However, this style is not recommended in new code, unless you are often passing a Hash as a positional argument, and are also using keyword arguments. Otherwise, use double splat:

def foo(**kwargs)

foo(k: 1) #=> {:k=>1}

Will my code break on Ruby 2.7?

A short answer is “maybe not”.

The changes in Ruby 2.7 are designed as a migration path towards 3.0. While in principle, Ruby 2.7 only warns against behaviors that will change in Ruby 3, it includes some incompatible changes we consider to be minor. See the “Other minor changes” section for details.

Except for the warnings and minor changes, Ruby 2.7 attempts to keep the compatibility with Ruby 2.6. So, your code will probably work on Ruby 2.7, though it may emit warnings. And by running it on Ruby 2.7, you can check if your code is ready for Ruby 3.0.

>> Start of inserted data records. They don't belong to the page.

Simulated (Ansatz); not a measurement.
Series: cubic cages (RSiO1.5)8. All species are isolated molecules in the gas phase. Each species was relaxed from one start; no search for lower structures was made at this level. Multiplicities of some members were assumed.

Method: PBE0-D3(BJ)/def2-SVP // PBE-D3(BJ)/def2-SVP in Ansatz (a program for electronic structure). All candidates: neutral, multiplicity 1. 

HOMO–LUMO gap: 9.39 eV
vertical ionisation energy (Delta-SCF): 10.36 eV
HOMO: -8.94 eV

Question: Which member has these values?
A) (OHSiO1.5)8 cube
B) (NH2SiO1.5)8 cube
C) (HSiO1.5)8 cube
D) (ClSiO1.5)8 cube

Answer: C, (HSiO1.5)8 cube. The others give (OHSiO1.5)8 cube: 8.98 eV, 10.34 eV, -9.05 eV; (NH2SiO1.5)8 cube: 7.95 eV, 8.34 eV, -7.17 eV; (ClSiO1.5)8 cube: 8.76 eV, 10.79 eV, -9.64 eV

If you want to disable the deprecation warnings, please use a command-line argument -W:no-deprecated or add Warning[:deprecated] = false to your code.

Handling argument delegation

Ruby 2.6 or prior

In Ruby 2, you can write a delegation method by accepting a *rest argument and a &block argument, and passing the two to the target method. In this behavior, the keyword arguments are also implicitly handled by the automatic conversion between positional and keyword arguments.

def foo(*args, &block)
  target(*args, &block)

Ruby 3

You need to explicitly delegate keyword arguments.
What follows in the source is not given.